Fame? Me?

I know you all have been wondering – where’s that What If? blog that I love (well, tolerate) so well. I’ve been working (‘nough said about THAT) and writing. First a novella as a sequel to my An Accidental Vampire story then a short story as a bridge between the two stories so the second (well, third in the series) will work better time frame wise and vampire maturity wise. Whoever heard of a vampire amateur sleuth anyway? Simon Gireaux may be a New Blood, (remember that term, there’s a shameless promotion moment coming) and a former peasant farmwife in 1650 France, but that doesn’t mean she’s not sharp enough to help solve a murder.

New Blood, a short story now available at www.smashwords.com/profile/view/davidburton, (told ya it was coming) helps take Simone from New Blood status to Young Blood (the afore  mentioned novella coming late summer. Can you not wait?) where she might reasonably be expected to be of help solving a murder. Now, all this heavy-duty back and forth writing is all part of my plan to become rich and famous.

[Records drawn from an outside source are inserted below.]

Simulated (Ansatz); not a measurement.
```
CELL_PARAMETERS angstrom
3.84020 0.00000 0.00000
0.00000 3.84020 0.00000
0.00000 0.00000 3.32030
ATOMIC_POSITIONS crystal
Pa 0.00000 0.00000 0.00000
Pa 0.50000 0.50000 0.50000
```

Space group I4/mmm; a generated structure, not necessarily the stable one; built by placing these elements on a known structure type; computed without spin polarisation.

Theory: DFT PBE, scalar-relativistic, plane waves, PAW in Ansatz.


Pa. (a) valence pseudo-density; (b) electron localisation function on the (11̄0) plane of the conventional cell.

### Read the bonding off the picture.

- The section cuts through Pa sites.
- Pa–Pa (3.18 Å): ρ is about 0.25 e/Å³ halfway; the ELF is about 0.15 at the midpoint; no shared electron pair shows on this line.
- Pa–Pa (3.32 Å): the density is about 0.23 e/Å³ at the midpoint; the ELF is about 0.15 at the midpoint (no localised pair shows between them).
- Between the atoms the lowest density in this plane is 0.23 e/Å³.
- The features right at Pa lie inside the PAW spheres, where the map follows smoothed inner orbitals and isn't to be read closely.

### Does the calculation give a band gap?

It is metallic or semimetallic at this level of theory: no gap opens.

Now I’d rather be rich than famous, but usually (there are exceptions and  no, I don’t want to talk about it) as a writer you need to be a FAMOUS!!! author to be rich.  Of course being a famous writer isn’t like being a rock star or movie star. Sure, they make the big bucks but who needs paparazzi sticking a camera in your face when go to the 7-11 for the milk your personal assistant forgot to pick up because that bitch waitress at the restaurant where he went to pick up the seaweed salad which only they know to make the proper way was so rude, or the ones who lay in wait hoping to get a photo of you without at least a half hour’s worth of makeup, or the ones who lurk in the bushes at the back of your compound hoping for a naked picture of you (I hate that. Don’t you?). Sure they get hot girls and hunky guys throwing themselves  at their feet (or wherever), and they get to go to fancy shmancy parties and glitzy movie premiers, but then they have to spend hours getting all glammed up  and haven’t they heard that every picture taken on a red carpet takes a little bit of their soul? Who wants  that kind of fame?

My kind of fame is more likely to be where I’m working in a bare, fifth floor walk up cold-water flat, pounding out brilliant prose on an ancient computer run on power bootlegged from a garish neon sign for the sleazy strip joint next door where the Ls are all missing and so it flickers GIR S GIR S GIR S all night as Disco pulses out into the dim nighttime street, grabbing drunk and horny and lonely men by the crotch and dragging them in to watch slightly past-their-prime women  make promises they won’t keep and with the lights on you might not want them to. And if I nod off from a bit too much hair of the dog there’s the occasional flash from across the street of an alcoholic PI snapping shaky pics of overweight, middle age men being ridden by a bleach blonde with a cowboy hat and boots who’s never seen a cow in her life but knows a donkey when she sees one.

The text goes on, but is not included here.